As an English teacher I always love to analyse Jesus’ parables with my Religious Education classes. Jesus was a master storyteller and teacher. He used literary devices such as allegory and hyperbole with such skill that he was able to draw his audience in, and then shock them with a twist that jarred them into personal reflection and recognising the seriousness of his message.
The parable of the wheat and the weeds is a great example of Jesus’s literary mastery. It is the story of a sower who plants wheat in his field, but an enemy secretly sows weeds among the wheat. As the plants grow, the weeds become apparent. The servants of the sower suggest pulling out the weeds, but the sower advises against it, recognising that uprooting the weeds may harm the wheat.

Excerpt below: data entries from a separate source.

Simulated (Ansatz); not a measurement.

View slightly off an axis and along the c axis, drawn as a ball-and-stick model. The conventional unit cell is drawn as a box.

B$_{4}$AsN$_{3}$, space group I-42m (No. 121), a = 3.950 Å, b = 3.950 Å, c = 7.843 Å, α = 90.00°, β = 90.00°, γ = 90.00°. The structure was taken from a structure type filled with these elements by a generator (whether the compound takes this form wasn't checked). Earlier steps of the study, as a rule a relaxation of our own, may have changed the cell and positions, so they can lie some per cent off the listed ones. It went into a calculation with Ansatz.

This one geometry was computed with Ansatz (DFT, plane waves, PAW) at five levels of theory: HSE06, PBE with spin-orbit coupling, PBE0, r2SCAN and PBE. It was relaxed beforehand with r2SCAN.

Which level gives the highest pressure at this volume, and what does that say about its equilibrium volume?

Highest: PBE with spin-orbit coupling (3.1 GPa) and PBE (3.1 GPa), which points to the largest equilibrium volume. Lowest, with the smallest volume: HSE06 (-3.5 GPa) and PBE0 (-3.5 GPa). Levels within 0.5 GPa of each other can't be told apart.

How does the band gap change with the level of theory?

There are several messages contained within this parable. Firstly, it acknowledges the reality of the coexistence of good and evil. Just as the enemy intentionally sows weeds among the wheat, evil exists alongside the good in our world. Jesus therefore dispels any notion that the world will be free from challenges and difficulties.
Secondly, the parable teaches the importance of patience and discernment. The master’s decision to wait until the harvest reflects God’s wisdom in allowing both good and evil to coexist temporarily. When we are quick to judge or act without discernment to remove someone or something it may inadvertently harm what is good. When we ignore someone within our friendship group because we don’t agree with their taste in music or we judge someone because of their religion, we are not creating community, we are not building the kingdom of God.
Finally, Jesus also reminds his followers not to lose hope in the face of evil but to persevere faithfully, knowing that a time will come when all things will be made right and that we need trust in God. We must resist the temptation of being overzealous weeders, judging others and excluding people, such judgements are not for us and should be left to God alone. Instead, we should focus our energy on our own growth. We should focus on faithfully living the gospel values and spreading the seeds of God’s kingdom – acceptance, hope, joy, peace, love – in a world marked by both goodness and evil.
Ultimately, the parable of the wheat and the weeds invites each of us to embrace the gospel values in our lives and to trust in God.